Crude oil and natural gas have been the major energy sources since the end of the nineteenth-century middle. In fact, the ratio of world oil and gas energy consumption to the overall energy consumption has risen from 27% in 1950 to 58% in 2019 [1]. Natural gas and its byproducts are used for energy production in different sectors (transport, electricity production, industrial engine powering, cooking, household heating, etc.).

In [2], it is underlined that natural gas combustion releases greenhouse gases (carbon dioxide (CO2)), Nitrous oxide (N2O), and methane (CH4) in the atmosphere, and this contributes to the climate change. To prevent disasters due to climate change, [3] recognized that the impacts of climate change will be much lower at the temperature increase of 1.5 °C as compared with 2 °C and resolved to pursue efforts to limit the temperature increase to 1.5 °C. This act [3] also recognizes that limiting global warming to 1.5 °C requires rapid, deep, and sustained reductions in global greenhouse gas emissions, including reducing global carbon dioxide emissions by 45% by 2030 relative to the 2010 level and to net zero around mid-century, as well as deep reductions in other greenhouse gases. To achieve this goal, the international community is relying on green energy whose majority is composed of renewable energy sources. Besides this, one can keep using natural gas until a quite move to renewable energy since natural gas is the cleanest fossil energy. Indeed, [2] shows that natural gas has a CO2 emission factor of 53.06 kg CO2 per mmBtu while coal and coke’s CO2 emission factors range between 93.28 kg and 113.67 kg CO2 per mmBtu and from 61.71 kg to 102.41 kg CO2 per mmBtu for crude oil and its byproduct oils.

Despite the obligation of the world to move to green energy, set at Paris Conference of Parties (COP21) in 2015, natural gas consumption continues rising till 2022. In fact, according to [4], [5], natural gas consumption has maintained a rising trend from 3,558.6 billion cubic meters in 2016, 4,034.9 billion cubic meters in 2021.

What is a Natural Gas?

The natural gas is a complex mixture of hydrocarbons with other compounds such as non-hydrocarbon gases (CO2, N2, H2S, etc.), water and metal impurities such as the steal (Fe), nickel (Ni), vanadium (V), found in gaseous form in an underground reservoir [3], [6], [7]. It is mainly composed of lighter hydrocarbons (C1-C4) and is also called methane (CH4). A reservoir is referred to as gas reservoir if the reservoir temperature is greater than the critical temperature of the reservoir fluid [8], [9]. A reservoir is an underground porous and permeable rock containing a natural, individual, and separated accumulation of hydrocarbons limited by a rock barrier and often an aquifer barrier characterized by a unique pressure system [7].

Types of Natural Gas

As spotlighted by [3], [8]–[13], there are four main types of gases: dry gas, wet gas, near-critical gas-condensate, and retrograde gas-condensate. A dry gas is predominantly composed of methane and non-hydrocarbons such as nitrogen and carbon dioxide [10]. The hydrocarbon mixture exists as a gas both in the reservoir and in the surface facilities [12]. Fig. 1 is a phase diagram of a dry gas reservoir. Usually, a system having a gas-oil ratio (GOR) greater than 100,000 scf/STB is considered to be a dry gas [9].

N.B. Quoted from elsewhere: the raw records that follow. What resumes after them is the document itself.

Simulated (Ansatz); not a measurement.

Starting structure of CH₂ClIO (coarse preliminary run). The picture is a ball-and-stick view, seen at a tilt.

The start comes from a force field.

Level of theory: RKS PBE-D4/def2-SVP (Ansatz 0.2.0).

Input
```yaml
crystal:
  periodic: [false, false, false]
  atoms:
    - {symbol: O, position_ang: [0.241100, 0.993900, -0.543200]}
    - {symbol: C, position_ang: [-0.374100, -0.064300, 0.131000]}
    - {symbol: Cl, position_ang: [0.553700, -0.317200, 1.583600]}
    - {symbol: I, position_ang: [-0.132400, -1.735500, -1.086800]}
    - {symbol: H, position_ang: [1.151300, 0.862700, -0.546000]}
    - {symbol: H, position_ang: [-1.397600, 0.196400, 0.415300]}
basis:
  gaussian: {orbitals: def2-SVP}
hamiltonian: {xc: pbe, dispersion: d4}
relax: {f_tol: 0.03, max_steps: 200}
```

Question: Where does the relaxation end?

Fig. 1. Phase diagram of a dry gas [8].

A wet gas is mainly composed of methane and other light components, with its phase envelope located entirely over a temperature range below that of the reservoir [10], [13]. A typical phase diagram of a wet gas is shown in Fig. 2, where the reservoir temperature is above the cricondentherm of the hydrocarbon mixture. According to [12], because the reservoir temperature exceeds the cricondentherm of the hydrocarbon system, the reservoir fluid always remains in the vapor phase region as the reservoir is depleted isothermally along the vertical line AB. However, as the produced gas flows to the surface, the pressure and temperature of the gas decline. If the gas enters the two-phase region, a liquid phase condenses out of the gas and is produced from the surface separators. Wet gases are characterized by GOR between 60,000 and 100,000 scf/STB, and stock-tank oil gravity above 60° API [9].

Fig. 2. Phase diagram of wet gas [8].

If the reservoir temperature is near the critical temperature, as shown in Fig. 3, the hydrocarbon mixture is classified as a near-critical gas condensate [9]. The volumetric behavior of this category of natural gas is described through the isothermal pressure declines as shown by the vertical line 1–3 in Fig. 3. The volumetric behavior of this category of natural gas is described through the isothermal pressure declines, which characterizes a rapid liquid buildup immediately occurring below the dew point [12]. This can be justified by the fact that several quality lines are crossed very rapidly by the isothermal reduction in pressure. At the point where the liquid ceases to build up and begins to shrink again, the reservoir goes from the retrograde region to a normal vaporization region [9].

Fig. 3. Typical phase diagram of a near-critical gas condensate system [8].

If the reservoir temperature lies between the critical temperature and cricondentherm of the reservoir fluid, the reservoir is classified as a retrograde condensate gas [12]. Most known retrograde condensate gas reservoirs range 3000 to 6000 psia and 200 to 400 °F [13]. The gas will droup-out liquid by retrograde condensation in the reservoir when the pressure falls below the dew point, from point 1 to point 2 in Fig. 4 [10]. Further condensation from the produced gas also occurs at separator conditions due to cooling. This hydrocarbon systems are characterized by GOR between 8,000 and 70,000 scf/STB (increases with time due to the liquid dropout and the loss of heavy components in the liquid) and a condensate gravity above 50° API [9], [14].

Fig. 4. Typical phase diagram for a retrograde condensate gas [8].

What is a PVT Analysis, and Why is PVT Analyses?

For the proper management of petroleum reservoirs, the main challenges of reservoir and petroleum engineers are to answer the following questions [6]: How large are the reserves? What will the primary recovery be? What kind of crude will be produced, and what will the market pay for it? Does the crude contain unwanted compounds that will destroy tubing or plug the well? For offshore wells, will the crude oil solidify at ocean-bottom temperatures, thereby stopping production? Will gas or condensate be produced at the surface? These questions can be answered through the reservoir fluid phase behavior and volumetric analysis [10] called pressure-volume-temperature (PVT) analysis. It is a series of analyses performed in laboratory whose results tell the behavior of the reservoir fluid when pressure and volume, pressure and temperature or temperature and volume change [15]. The main experiments used for natural condensate gas PVT analysis are gas chromatography tests, flash differential and expansion, constant mass expansion, dew point test, and constant volume depletion [6], [16], [17].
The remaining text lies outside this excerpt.